By Anthony Faiola
The days of calling the dollar almighty may be numbered.
Since World War II, when the dollar eclipsed the British pound as the king of world currencies, the United States has reaped the rewards of its monetary strength. The greenback's sense of indestructibility allowed the U.S. government to borrow cheaply and gave rise to an era of rich American globetrotters toting the world's most easily convertible form of cash.
But the financial crisis that started in the United States is dramatically intensifying the debate over the future of the dollar, and whether it can, or should, remain at the top of the financial food chain. Although a meaningful shift away from the dollar is likely to take years or more, some analysts believe that the debate is now reaching a tipping point.

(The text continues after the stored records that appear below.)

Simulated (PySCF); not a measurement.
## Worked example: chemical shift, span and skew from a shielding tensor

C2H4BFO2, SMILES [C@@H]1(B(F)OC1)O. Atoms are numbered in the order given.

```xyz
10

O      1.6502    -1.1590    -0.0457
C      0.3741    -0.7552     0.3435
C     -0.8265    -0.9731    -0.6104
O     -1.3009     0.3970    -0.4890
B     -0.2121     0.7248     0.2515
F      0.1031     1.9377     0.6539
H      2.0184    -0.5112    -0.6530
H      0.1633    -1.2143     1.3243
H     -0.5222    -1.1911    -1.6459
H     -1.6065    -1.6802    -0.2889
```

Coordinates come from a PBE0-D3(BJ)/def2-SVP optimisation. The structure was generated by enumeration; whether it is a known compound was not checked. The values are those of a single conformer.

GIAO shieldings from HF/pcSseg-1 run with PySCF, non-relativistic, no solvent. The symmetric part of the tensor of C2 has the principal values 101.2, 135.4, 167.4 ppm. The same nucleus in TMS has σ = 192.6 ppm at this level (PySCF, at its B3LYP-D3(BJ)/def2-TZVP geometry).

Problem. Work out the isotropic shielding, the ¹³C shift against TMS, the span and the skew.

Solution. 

Last week, the leaders of Brazil, Russia, India and China -- whose governments are some of the world's largest dollar holders -- jointly declared the need for a "more diversified international monetary system," sparking a drop in the greenback on world markets. In recent months, China in particular has led a campaign for a new world monetary order, arguing that the financial crisis has exposed profound vulnerabilities in the U.S. economy and financial system. Those flaws, critics argue, show it is simply too risky for the world's central banks to rely largely on the dollar for their global reserves.
At the same time, Beijing has taken unprecedented steps to increase the international role of its own currency, the yuan, to a level commensurate with China's relatively new status as a major economic power. In the coming weeks, the International Monetary Fund -- the institution charged with the monitoring and stability of the global economy -- will issue a vast amount of currency-like assets known as Special Drawing Rights, which some analysts see as a long-term substitute for the hordes of dollar reserves being held by central banks around the world. Some now envision that the dollar will fall from its recent levels of 60 to 65 percent of international reserves to less than 50 percent a decade from now.